Scrape UK Property Prices from Rightmove (Dataset Builder)
Rightmove is one of the best sources for UK property market data — but it’s also the kind of site where scrapers get unreliable fast if you don’t treat networking like a first‑class problem.
In this guide you’ll build a dataset builder that:
- crawls Rightmove search results (pagination)
- extracts listing URLs + IDs
- visits each listing page (details)
- parses real HTML (no guessed selectors)
- retries cleanly (with timeouts + backoff)
- exports a tidy CSV you can analyze
We’ll use Python + BeautifulSoup for parsing, and ProxiesAPI for a resilient request layer.

Rightmove is a high-traffic target where request patterns matter. ProxiesAPI helps you rotate IPs, keep sessions consistent when needed, and reduce flaky blocks as you scale your dataset.
What we’re scraping (Rightmove structure)
Rightmove has multiple sections (for sale, to rent, sold prices, etc.). The exact HTML and URL parameters can change over time, so the key is to:
- Start from a real search URL you can load in a normal browser
- Inspect the results page markup and identify listing links
- Follow listing pages and extract stable fields
For this tutorial we’ll target a Sold Prices / results‑style page and then fetch details.
A note on legality + load
- Respect robots/ToS for your use case.
- Keep request rate reasonable.
- Cache results; don’t re-download pages unnecessarily.
Setup
python -m venv .venv
source .venv/bin/activate
pip install requests beautifulsoup4 lxml tenacity python-dotenv
We’ll use:
requestsfor HTTPBeautifulSoup(lxml)to parsetenacityfor retries (cleaner than hand-rolled loops)
ProxiesAPI request wrapper (timeouts, retries, headers)
This is the part that keeps your scraper from dying at scale.

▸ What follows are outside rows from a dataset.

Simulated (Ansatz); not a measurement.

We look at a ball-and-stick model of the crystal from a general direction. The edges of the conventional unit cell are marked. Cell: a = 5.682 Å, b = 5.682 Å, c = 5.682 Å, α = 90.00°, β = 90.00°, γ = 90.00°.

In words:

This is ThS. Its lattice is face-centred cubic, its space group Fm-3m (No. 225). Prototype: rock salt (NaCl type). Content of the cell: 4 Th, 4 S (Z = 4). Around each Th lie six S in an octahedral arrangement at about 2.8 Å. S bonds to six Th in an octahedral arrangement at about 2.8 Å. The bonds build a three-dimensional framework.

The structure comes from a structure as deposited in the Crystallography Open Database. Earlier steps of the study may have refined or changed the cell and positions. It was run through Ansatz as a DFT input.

You’ll need a ProxiesAPI key in your environment:
export PROXIESAPI_KEY="YOUR_KEY"
Here’s a practical wrapper. ProxiesAPI’s exact endpoint/params depend on your account plan and product surface, so treat the build_proxiesapi_url() function as the integration point.
import os
import time
import random
import urllib.parse
import requests
from tenacity import retry, stop_after_attempt, wait_exponential_jitter
PROXIESAPI_KEY = os.environ.get("PROXIESAPI_KEY")
TIMEOUT = (10, 35) # connect, read
session = requests.Session()
UA_POOL = [
"Mozilla/5.0 (Macintosh; Intel Mac OS X 10_15_7) AppleWebKit/537.36 (KHTML, like Gecko) Chrome/124.0 Safari/537.36",
"Mozilla/5.0 (X11; Linux x86_64) AppleWebKit/537.36 (KHTML, like Gecko) Chrome/124.0 Safari/537.36",
"Mozilla/5.0 (Windows NT 10.0; Win64; x64) AppleWebKit/537.36 (KHTML, like Gecko) Chrome/124.0 Safari/537.36",
]
def build_proxiesapi_url(target_url: str) -> str:
"""Build the ProxiesAPI request URL for a given target.
Replace this with the exact ProxiesAPI format you use (query param, path-based, etc.).
The goal: ProxiesAPI fetches the target page and returns the HTML.
"""
if not PROXIESAPI_KEY:
raise RuntimeError("Missing PROXIESAPI_KEY in environment")
# Example pattern (adjust to ProxiesAPI docs for your account):
# https://api.proxiesapi.com/?auth_key=KEY&url=https%3A%2F%2Fexample.com
return "https://api.proxiesapi.com/?" + urllib.parse.urlencode(
{
"auth_key": PROXIESAPI_KEY,
"url": target_url,
# Optional toggles you may have available:
# "country": "GB",
# "render": "false",
}
)
@retry(stop=stop_after_attempt(5), wait=wait_exponential_jitter(initial=1, max=20))
def fetch_html(url: str) -> str:
headers = {
"User-Agent": random.choice(UA_POOL),
"Accept": "text/html,application/xhtml+xml,application/xml;q=0.9,*/*;q=0.8",
"Accept-Language": "en-GB,en;q=0.9",
"Cache-Control": "no-cache",
"Pragma": "no-cache",
}
proxied = build_proxiesapi_url(url)
r = session.get(proxied, headers=headers, timeout=TIMEOUT)
# If ProxiesAPI returns non-200, treat as retryable.
r.raise_for_status()
# Some proxy layers return a JSON envelope; if yours does, parse it here.
return r.text
Why this structure works:
- timeouts stop “hang forever” failure
- exponential backoff + jitter avoids hammering
- rotating UAs reduces fingerprint consistency
Step 1: Start from a real Rightmove search URL
Create a search in your browser (location + filters) and copy the URL.
Example (you should replace this with your real query URL):
SEARCH_URL = "https://www.rightmove.co.uk/house-prices.html" # placeholder
Rightmove result pages typically paginate via parameters like index/page or internal navigation. Your first job is to discover the next page link in HTML.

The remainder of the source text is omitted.